SALES & MARKETING

03.10.2025 - 12.01.2026  / Week 1 - Week 15

Emily Goh Jin Yee / 0357722 / Bachelor of Design (Honours) in Creative Media 

Exchange Semester in Manchester Metropolitan University, United Kingdom / BA (Hons) Advertising and Brand Communications

Sales and Marketing / 5X5Z0029 / Sec 01


TABLE OF CONTENTS

1. INSTRUCTIONS

2. TASKS

3. REFLECTION


INSTRUCTIONS



TASKS

For this task, we worked in a group to analyse and enhance an existing Product Service Offering (PSO) from a real organisation, following the Sales and Marketing module brief. Our group selected Nike as the brand and focused on improving its existing online shoe sizing experience by developing an enhanced PSO called Nike FitMatch.

Stage 1: Understanding the Brief and Group Planning

We began by carefully reviewing the assignment brief to understand the required components: enhancing a PSO, creating a value proposition, and developing five marketing messages across the customer journey (awareness, consideration, purchase, retention, and advocacy). Early group meetings were held on Microsoft Teams to divide responsibilities based on individual strengths and ensure equal contribution.

My role within the group focused on several key areas. I was responsible for developing the customer persona, ensuring it was consistent with the identified pains, gains, and target audience. I also supported the purchase, retention, and advocacy stages of the customer journey by helping to define the objectives, marketing messages, and digital touchpoints.

In addition, I contributed to the creation of the presentation slides, reviewing the overall content to ensure clarity, coherence, and alignment with the assignment brief. 


Stage 2: Research and Audience Definition

We conducted secondary research using academic sources (e.g. Mintel, Statista, consumer behaviour literature) to understand consumer pain points related to online footwear purchasing. Research highlighted common issues such as sizing uncertainty, fear of discomfort or injury, and high return rates in online shoe purchases.

Based on this research, we defined our target audience as Millennial recreational runners, as they:

  • Run regularly (1–3 times per week)

  • Prefer online shopping for convenience

  • Value comfort, performance, and personalised digital tools

This research directly informed the creation of a realistic and academically justified customer persona.


Stage 3: Developing the Customer Persona

The customer persona was designed to reflect the target audience’s jobs, pains, and gains, ensuring consistency with the value proposition and enhanced PSO. Following tutor feedback, the persona was revised to clearly align with:

  • Identified pains (e.g. sizing uncertainty, frustration with returns)

  • Desired gains (e.g. confidence, injury prevention, convenience)

The persona was also mapped across the five-stage customer journey required in the brief, ensuring coherence between the persona, marketing messages, and journey stages.


Stage 4: Customer Journey Mapping

We then created a detailed customer journey map showing how the persona progresses from awareness to advocacy. Each stage included:

  • Clear marketing objectives

  • Digital touchpoints (e.g. Instagram, Nike App, email, dashboard)
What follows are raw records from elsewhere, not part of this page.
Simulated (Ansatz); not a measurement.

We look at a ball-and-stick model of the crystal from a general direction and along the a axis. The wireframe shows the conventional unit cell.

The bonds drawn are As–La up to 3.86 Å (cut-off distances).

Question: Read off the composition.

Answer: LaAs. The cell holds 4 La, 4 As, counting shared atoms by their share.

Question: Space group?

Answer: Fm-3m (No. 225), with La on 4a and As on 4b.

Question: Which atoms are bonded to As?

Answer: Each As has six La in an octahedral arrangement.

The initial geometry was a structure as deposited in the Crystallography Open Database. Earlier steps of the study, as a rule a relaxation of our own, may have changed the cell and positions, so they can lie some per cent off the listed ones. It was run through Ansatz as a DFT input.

  • Justified actions based on marketing theory and consumer behaviour research

To strengthen clarity, we used keywords on slides and planned to explain each stage verbally during the recorded presentation.


Stage 5: Marketing Messages and Visual Mockups

For the marketing messages, we created one message per customer journey stage, ensuring each message addressed either a pain point or gain relevant to that stage. Following feedback from the professor, we enhanced our slides by including UI mockups to visualise how the PSO would function in real-life contexts.

My contribution included:

  • Purchase-stage mockups showing FitScore, personalised recommendations, and one-click checkout

  • Retention-stage concepts showing notifications, dashboards, and personalised updates

These visuals helped demonstrate how the enhanced PSO supports decision-making, loyalty, and long-term engagement.


Stage 6: Feedback, Iteration, and Finalisation

After receiving formative feedback from the professor, we made several key improvements:

  • Reordered slides to improve coherence and narrative flow

  • Revised the customer persona to better align with pains, gains, and the five-stage journey

  • Added visual mockups to support each marketing stage

This iterative process strengthened the academic justification and practical realism of our proposal.


Fig 1.1 Task distribution and slide content







REFLECTION

Experience

This project was a valuable learning experience both academically and personally. From an academic perspective, working on the customer persona and customer journey reinforced my understanding of how sales and marketing theory can be applied to a real-world product service offering. Developing the purchase, retention, and advocacy stages helped me better understand how different objectives, messages, and digital touchpoints are required at each stage of the customer journey.

Creating the customer persona felt very familiar to me, as it closely aligned with the work I regularly complete in my UI/UX modules. Defining user goals, pains, and behaviours is a process I am already confident with, which made this part of the project straightforward and efficient. This allowed me to focus more on ensuring consistency across the persona, customer journey, and marketing messages rather than struggling with the methodology itself.

On a personal level, this project highlighted the realities of group work. Despite maintaining a respectful and cooperative attitude throughout, there were challenges related to communication and group dynamics. I chose to remain professional and focused on completing my responsibilities rather than engaging in conflict, which helped ensure my contributions were clearly reflected in the final outcome.

Overall, this project strengthened my ability to apply existing UX research skills to a marketing context, while also improving my resilience and professionalism when working in difficult team environments. It reinforced the value of transferable skills and confirmed that my background in UI/UX gives me a strong foundation for strategic marketing projects.